Tips to Greening Your Education
There are many ways to enhance your green education at the UA. Find information below on crafting your degree to more closely suit your environment and sustainability interests, focusing on a discipline through your studies, getting involved in applicable initiatives both on and off campus, and looking ahead to your career.
Crafting your Degree
Personalized Majors and Minors
So you’ve browsed the Green Degree Guide but can’t find a degree path that matches your academic interests. Now what? Certain colleges and degrees allow you to personalize an interdisciplinary program through which you can pick classes based on your interests. The first step is to research majors that interest you. Try out UA's Degree Search to see the multitude of available options. Next, meet with advisors to discuss customizing programs based on your future career goals. They will help you find suitable classes to fulfill your aspirations and complete your declared degree. You can also visit the Green Course Guide to find courses that you might be able to incorporate into your studies that are focused on the environment and sustainability. Some customizable degree options are as follows:
- Information, Science, Technology and Arts
- Interdisciplinary General or Global Studies
- Thematic Minor
Make Your Major Work for You – Substitute Classes
Let’s say you have identified and like your major, but you would like to have more of a focus on the environment and sustainability. Use a valuable resource: your advisor. There are two types of courses within majors: core and suggested. Core courses are requirements to take if you want to graduate with a degree in a certain discipline. However, you can work with your advisor to substitute the suggested courses within your major to classes that better align with your interests.

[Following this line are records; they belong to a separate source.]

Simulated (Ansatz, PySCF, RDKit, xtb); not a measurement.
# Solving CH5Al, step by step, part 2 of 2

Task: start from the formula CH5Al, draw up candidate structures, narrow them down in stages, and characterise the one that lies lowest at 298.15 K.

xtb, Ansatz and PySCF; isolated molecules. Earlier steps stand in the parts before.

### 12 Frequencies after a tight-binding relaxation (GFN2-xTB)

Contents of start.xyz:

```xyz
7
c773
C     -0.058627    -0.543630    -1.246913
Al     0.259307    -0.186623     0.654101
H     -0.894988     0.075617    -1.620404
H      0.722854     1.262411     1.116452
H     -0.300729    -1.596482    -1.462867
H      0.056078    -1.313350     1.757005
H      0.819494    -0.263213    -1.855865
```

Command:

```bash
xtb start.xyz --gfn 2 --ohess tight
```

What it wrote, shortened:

Elective and focus area courses for which you are provided with a large list of class options are the most easily substituted. Remember that the course you substitute needs to have similar learning objectives and a similar course level to your program's original suggested course. For example, you cannot substitute a 300 level course with a 100 level course. Your advisor will let you know if the substitution you want is a reasonable and will help you enroll. Visit the Green Course Guide to review courses that may interest you, and then talk to your advisor to see if substituting courses is a possibility.
Focusing your Discipline
- Make Gen Eds Work For You
General Education course requirements (Gen Eds) offer you an opportunity to explore disciplines that you would not be exposed to otherwise. Take advantage of them because they can be a lot of fun! Explore the Green Course Guide to find Gen Eds that interest you, and can help you learn about the environment and sustainability in different contexts.
- Work with Your Professors
Each semester professors give out syllabi detailing the course's specific path and assignments. If you are passionate about a certain subject, professors have the power to help you explore more about that subject by being flexible with their assignments. For example, if you are given a paper topic that does not interest you, you can propose to the professor a different topic for your paper that is related to the class and also related to the environment and sustainability. At the UA you have the ability to create the education you want, and professors are excited to see students who are ready to learn and show initiative. Some professors might not allow you to do this, especially in larger lower division classes (100-200 level), but it does not hurt to ask.
If you are an Honors student, you can use Honors courses to your advantage by working closely with your professor to learn more about a certain subject. Honors students typically have to do extra research or write extra papers for a class to count towards Honors credit. Why not use this opportunity to write about something you are excited about? You can work with your professor to make your focus on the environment and sustainability, so you get more out of the course. Additionally, if you are a freshman and you have an idea for a research project you can work on with a professor, check out the Honors First Year Project. This will give you great experience while expanding your knowledge about environment and sustainability topics in the first year of your undergraduate career.
- Independent Studies, Internships and Research
Did you know you can receive class credit for doing research or working with an organization that interests you? Through an Independent Study class, you can work with a professor on a project of your choosing. This can be developing an independent research project or assisting them with research. You will have to make a plan with a professor and get it approved by your advisor. Additionally, you can make interning at an on or off campus business or non-profit that relates to your interests count as an Independent Study class. This is a great way to give yourself some freedom and hands on experience to learn a lot about a subject. Note that in order to receive credit for a course like this, you will have to complete at least 45 hours of research or interning. Some majors require you to have an independent study, internship, or research assistantship, but if your major does not, you can talk to your advisor about substituting an Independent Study class so you can pursue your interests.
- Capstone Projects/Honors Thesis
Many degree programs require a Capstone Project, which is similar to the Honors Thesis required to graduate with Honors. You can work with your advisors to either research or implement a project focused on the environment or sustainability to fulfill these requirements. You can even apply for a Mini Grant ($1,500) through the UA Green Fund to help support your research or project. This is a great opportunity to gain more experience, and to expand your resumé as you complete your undergraduate career.
Getting involved on campus or with a local organization gives you many opportunities and learning experiences that can never be obtained in a classroom. This is an opportunity to build your skills, learn what your passions are, and make lifetime connections with people that can help you build your career. Here are just a few ways you can get involved to enhance your green education. Visit the Green Engagement Guide for more information.
Looking Ahead: Careers
It is never too early to start thinking about what you want to do in the future and planning how you are going to get there. Career Services offers a Green Career Guide that can help you prepare and search for a profession related to the environment and sustainability.